Wednesday, June 20, 2012

Fundmantal attributes define a game.

I really liked this part of the book.  She identifies six different kinds of games.  These are different not because of superficial attributes, but because they are fun/effective for fundamentally different reasons.  I like this so much because it has fantastic implications for designing games, gamifying other systems, and understanding the psychology behind games.  As usual, I will add my two cents for each one.

1.       Busywork games (bejeweled): something to distract you, refresh your right brain, give you rapid and frequent successes, guaranteed feeling of productivity to counteract a lack of productivity in real life.
2.       Knowledge/strategy games (crossword puzzles): large sense of accomplishment due to personal strengths. To counteract failure or lack of feedback in real world.
3.       Physical games (sports): endorphins of fatigue and challenge of competition. To counter boredom in real world.  Lots of opportunity for Fiero.
4.       Discovery games: investigate and explore new worlds (physical, virtual, knowledge) to counteract repetitive determinism in the real world.
5.       Teamwork games (ropes courses): collaboration, cooperation, division of labor, reliance.  To counter solitude in the real world. When your activity is linked to the team, you can’t quit without hurting others (peer pressure to keep going).  When rewards are linked you win or lose together, not competitively.
6.       Creative games  (Sims): make meaningful decisions that create something good (art or function). To counteract transactional activity in real world.

I used some human factors technical terms here, so if you want more information on any of these, feel free to ask in the comments (or shoot me an email).

Human Factors basis for why games are fun.

Charles Mauro published an incredibly insightful case on what makes games work – using Angry Birds as a demonstration.  This is my interpretation of the major points he makes (to see my basic philosophy about gamification, see here and here). I am sure he will let me know if any of it is way off.

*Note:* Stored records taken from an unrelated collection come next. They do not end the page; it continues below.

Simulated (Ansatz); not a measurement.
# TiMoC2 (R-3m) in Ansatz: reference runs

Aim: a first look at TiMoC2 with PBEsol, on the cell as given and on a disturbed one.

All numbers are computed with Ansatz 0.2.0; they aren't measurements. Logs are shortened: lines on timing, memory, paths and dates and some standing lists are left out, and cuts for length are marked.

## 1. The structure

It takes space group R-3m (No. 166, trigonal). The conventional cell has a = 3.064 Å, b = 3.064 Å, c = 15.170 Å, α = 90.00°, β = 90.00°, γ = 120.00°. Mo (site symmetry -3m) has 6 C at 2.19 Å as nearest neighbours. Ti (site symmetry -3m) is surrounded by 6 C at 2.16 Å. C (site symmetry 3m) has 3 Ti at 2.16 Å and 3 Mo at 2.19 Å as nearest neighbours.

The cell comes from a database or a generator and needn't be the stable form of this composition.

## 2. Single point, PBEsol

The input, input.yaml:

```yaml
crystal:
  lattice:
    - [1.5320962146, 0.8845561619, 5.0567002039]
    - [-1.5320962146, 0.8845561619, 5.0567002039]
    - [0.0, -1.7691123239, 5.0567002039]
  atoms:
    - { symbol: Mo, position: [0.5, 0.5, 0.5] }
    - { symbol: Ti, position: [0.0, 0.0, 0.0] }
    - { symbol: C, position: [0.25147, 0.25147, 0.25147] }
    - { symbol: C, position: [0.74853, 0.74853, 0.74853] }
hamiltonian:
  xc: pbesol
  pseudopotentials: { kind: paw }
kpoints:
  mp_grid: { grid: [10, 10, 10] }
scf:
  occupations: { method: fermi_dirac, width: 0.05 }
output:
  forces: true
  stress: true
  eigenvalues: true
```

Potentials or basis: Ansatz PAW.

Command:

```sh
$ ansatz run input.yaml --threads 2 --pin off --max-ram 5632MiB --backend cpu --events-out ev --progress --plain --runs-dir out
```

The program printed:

Games make a system engaging when/if they:
·         Use a simple basic interaction model that allows users to build a robust schema quickly (during their first user experience).  This reduces the need to learn the interaction model, which most users find frustrating.  It is not as fun as learning content.
·         Have a response time that is fast enough for effective interaction (users get what they need before they need to use it), but slow enough and variable enough to create mystery and anticipation.  The response/feedback should also be slow enough to enable learning (time to process the feedback) and error correction (time to change before an action has irreversible negative consequences) when appropriate.
·         Have some variation just for observation – no learning is necessary but again adds more mystery and anticipation and keeps it from getting stale.
·         Never require more working memory than the user has available. But don't require so little that it becomes boring.  This can be done by including variations that are not essential for use, but enhance use.  This means users can learn them at their own pace and can forget them without penalty.  This keeps it from getting stale.  It also allows users to allocate more working memory when they want to, but less when they need to.
·         Provide breaks periodically to prevent WM and attention from fatiguing.   This is especially effective during phase shifts (when a user makes it to a higher level, there is often a pause to “load” the next one).
·         Enhance mystery by having some responses that appear without any user input and at random intervals.
·         Use audio to give advance warning of pace.  But have the audio vary enough not to get boring.  The mean pace can be equal to the interface pace but vary a little faster and little slower along the way. 
·         The audio is synched with interface actions as well as its pace.
·         The visual complexity matches the game interaction complexity.

Most of these are true for enhancing user experience in general.  They create a sense of "flow".  But they are even more critical for games because without flow a game is just work.